Dataproc Cluster Network Configuration

Overview

The Compute Engine Virtual Machine instances in a Dataproc cluster, consisting of master and worker VMs, must be able to communicate with each other using ICMP, TCP (all ports), and UDP (all ports).

Firewall rule requirement

Dataproc requires that you create an ingress allow firewall rule with the following characteristics:

  • The source for the rule must include the cluster's VMs. You can define a source using IP address ranges or you can identify VMs using source tags or source service accounts. If you omit a source specification, the firewall rule will use the range 0.0.0.0/0 (any IP address) as the source. If your Dataproc VMs have external IP addresses, this means they can accept traffic from anywhere on the Internet. Consequently, you should define the source to be as narrow as possible to meet your needs and secure your cluster.

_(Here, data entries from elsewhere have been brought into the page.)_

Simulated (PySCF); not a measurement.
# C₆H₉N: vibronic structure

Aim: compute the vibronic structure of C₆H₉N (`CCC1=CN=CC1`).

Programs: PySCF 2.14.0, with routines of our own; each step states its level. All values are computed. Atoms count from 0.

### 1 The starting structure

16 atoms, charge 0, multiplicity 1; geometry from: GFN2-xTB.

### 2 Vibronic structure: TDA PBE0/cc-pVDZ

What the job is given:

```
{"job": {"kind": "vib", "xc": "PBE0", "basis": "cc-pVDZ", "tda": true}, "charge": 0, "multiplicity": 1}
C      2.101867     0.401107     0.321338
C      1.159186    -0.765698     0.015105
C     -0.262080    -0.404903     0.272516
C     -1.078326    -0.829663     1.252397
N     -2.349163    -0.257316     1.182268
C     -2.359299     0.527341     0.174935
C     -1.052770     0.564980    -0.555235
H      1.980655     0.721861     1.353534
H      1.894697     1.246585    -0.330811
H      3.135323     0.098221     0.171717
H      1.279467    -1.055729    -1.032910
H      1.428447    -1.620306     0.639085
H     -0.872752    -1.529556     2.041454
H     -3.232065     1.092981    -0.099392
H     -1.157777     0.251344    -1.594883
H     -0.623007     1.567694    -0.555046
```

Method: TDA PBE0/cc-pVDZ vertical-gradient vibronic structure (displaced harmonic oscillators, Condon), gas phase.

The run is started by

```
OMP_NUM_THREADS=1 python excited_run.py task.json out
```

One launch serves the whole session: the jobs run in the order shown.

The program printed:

  • The target for the rule must identify the cluster's VMs. The target can be all VMs in the VPC network, or you can identify specific target VMs using target tags or target service accounts.

  • The rule must include the following protocols and ports: TCP (all ports, 0 through 65535), UDP (all ports, 0 through 65535), and ICMP.

    gcloud compute firewall-rules create my-subnet-firewall-rule --allow tcp
    
    It's best to specify an ingress allow firewall rule with a specific source range or to identify Google Cloud VMs by network tag or service account. Refer to the firewall rules overview for additional information.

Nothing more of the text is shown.